PROVIDENCE, RI - A combustible wood dust explosion and fire that injured a worker at Inferno Wood Pellet Inc. was "preventable," according to Patrick Griffin, area director of the Occupational Safety and Health Administration's office in Rhode Island.
OSHA cited Inferno for 11 serious violations of workplace safety standards and has proposed $43,400 in fines related to the Aug 20 incident that partly demolished the building. According to OSHA, the explosion was ignited by wood dust in the wood pellet plant's production room that migrated to a retention bin.
NBC 10 TV reported that the force of the explosion threw the injured worker 20 feet. He was treated for first- and second-degree burns.
"While no one was killed, the potential for death and serious injury was real, present and preventable," Griffin said. "The lack of safeguards allowed the initial fire and explosion to occur and spread in a chain reaction to other equipment and through the plant. If this employer had adhered to applicable OSHA and National Fire Protection Association standards, that would have helped prevent the fire and explosion from occurring and spreading."

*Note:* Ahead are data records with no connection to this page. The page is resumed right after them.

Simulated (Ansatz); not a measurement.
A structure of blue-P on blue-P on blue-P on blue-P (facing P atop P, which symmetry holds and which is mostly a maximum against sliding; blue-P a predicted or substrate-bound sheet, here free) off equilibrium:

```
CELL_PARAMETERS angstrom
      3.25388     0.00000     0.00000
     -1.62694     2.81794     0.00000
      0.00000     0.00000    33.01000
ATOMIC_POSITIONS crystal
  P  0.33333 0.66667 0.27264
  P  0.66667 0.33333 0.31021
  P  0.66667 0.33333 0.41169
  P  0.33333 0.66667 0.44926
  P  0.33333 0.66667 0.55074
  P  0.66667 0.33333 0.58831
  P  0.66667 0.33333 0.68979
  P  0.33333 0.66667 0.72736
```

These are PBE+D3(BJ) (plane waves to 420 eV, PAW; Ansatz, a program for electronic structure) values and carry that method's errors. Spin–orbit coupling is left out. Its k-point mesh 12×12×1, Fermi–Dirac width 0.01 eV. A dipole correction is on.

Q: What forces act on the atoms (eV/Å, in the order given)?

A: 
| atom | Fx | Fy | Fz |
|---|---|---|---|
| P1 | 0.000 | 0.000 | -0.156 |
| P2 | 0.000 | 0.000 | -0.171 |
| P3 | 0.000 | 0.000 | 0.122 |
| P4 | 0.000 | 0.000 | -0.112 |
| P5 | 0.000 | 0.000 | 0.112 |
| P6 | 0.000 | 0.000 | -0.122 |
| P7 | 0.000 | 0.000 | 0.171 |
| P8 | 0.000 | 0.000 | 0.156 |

OSHA said its investigation of Inferno Wood Pellet's plant found accumulations of combustible wood dust on various locations and surfaces within the plant. "(E)mployees were exposed to wood dust explosions, deflagrations, or rapid combustion, and other fire hazards," OSHA said.
Among other hazards, the dust retention bin lacked spark detection, explosion and fire suppression devices and explosion venting systems. In addition, OSHA said the dust collection systems and dust segregation barriers were not maintained to minimize fire sources and an opening in the wall between the production room and chip room allowed a fireball to spread.
An incomplete and inadequate fire prevention plan, lack of dust-electrical equipment where combustible wood dust accumulated and lack of worker training.
OSHA provides information on wood dust hazards and safeguards at go.usa.gov/KxSj .
Inferno has 15 business days from receipt of its citations and proposed penalties to comply, meet informally with OSHA's area director, or contest the findings before the independent Occupational Safety and Health Review Commission.